American Eagle Outfitters
In the first half of fiscal 2018, American Eagle Outfitters’ (AEO) gross margin expanded 130 basis points to 36.8% due to the leverage it achieved in rent expenses.
The company’s SG&A (selling, general, and administrative) expense rate improved by ten basis points to 24.9%. Its operating margin expanded 240 basis points to 7.1%. Its management hasn’t provided any outlook for fiscal 2018.
Abercrombie & Fitch
Due to increases in its sales, Abercrombie & Fitch’s (ANF) gross margin for the first half of fiscal 2018 expanded 60 basis points to 60.3%. Its marketing, general, and administrative expense rate increased 60 basis points to 15.8%. However, higher sales and a higher gross profit lowered its operating loss to ~$42.0 million from the $91.3 million loss it reported in the first half of fiscal 2017.

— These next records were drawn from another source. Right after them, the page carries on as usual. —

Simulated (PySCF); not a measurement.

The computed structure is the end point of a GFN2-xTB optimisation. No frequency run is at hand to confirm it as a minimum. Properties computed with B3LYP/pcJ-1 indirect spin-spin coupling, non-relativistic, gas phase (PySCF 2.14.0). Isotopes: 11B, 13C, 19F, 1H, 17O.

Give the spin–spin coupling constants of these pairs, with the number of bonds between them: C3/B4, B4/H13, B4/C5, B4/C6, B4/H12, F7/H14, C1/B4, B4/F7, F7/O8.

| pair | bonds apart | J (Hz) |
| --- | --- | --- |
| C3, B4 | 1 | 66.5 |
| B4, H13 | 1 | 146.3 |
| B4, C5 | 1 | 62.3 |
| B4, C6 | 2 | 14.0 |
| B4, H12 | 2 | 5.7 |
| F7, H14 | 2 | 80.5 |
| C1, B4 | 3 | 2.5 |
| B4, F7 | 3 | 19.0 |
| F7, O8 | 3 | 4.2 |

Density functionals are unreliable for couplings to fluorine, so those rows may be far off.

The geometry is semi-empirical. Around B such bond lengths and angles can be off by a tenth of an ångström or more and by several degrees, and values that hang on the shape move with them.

For fiscal 2018, Abercrombie & Fitch expects a marginal expansion from the gross margin of 59.7% it delivered in fiscal 2017. Higher average unit costs are expected to partially offset the benefits of higher average unit retail. The company expects its operating expenses to rise 2.5%.
Urban Outfitters’ (URBN) gross margin expanded 150 basis points to 34.4% in the first half of fiscal 2019. The company’s improved margin was due to lower markdowns and leverage achieved in store occupancy costs. Its SG&A expense rate improved 180 basis points to 25.2% due to sales growth and savings from its store portfolio streamlining. For the first half, the company’s operating margin was 9.2%, up from 5.9% in the first half of fiscal 2018.
For fiscal 2019, Urban Outfitters’ SG&A expenses could increase 6% as the company accelerates its investments.
What’s ailing L Brands?
L Brands’ (LB) margin performance was dismal in the first half of fiscal 2018. Its gross margin contracted 150 basis points to 35.7% due to Victoria’s Secret’s lower merchandise margin. The company achieved leverage in buying and occupancy costs at Bath & Body Works. Its general, administrative, and store operating expenses were up 14% to $1.62 billion, while the corresponding expense rate increased 150 basis points to 28.9%.
Its higher expenses were driven by incremental wages and expansion in the Greater China area. Consequently, its operating margin contracted 300 basis points to 6.8%.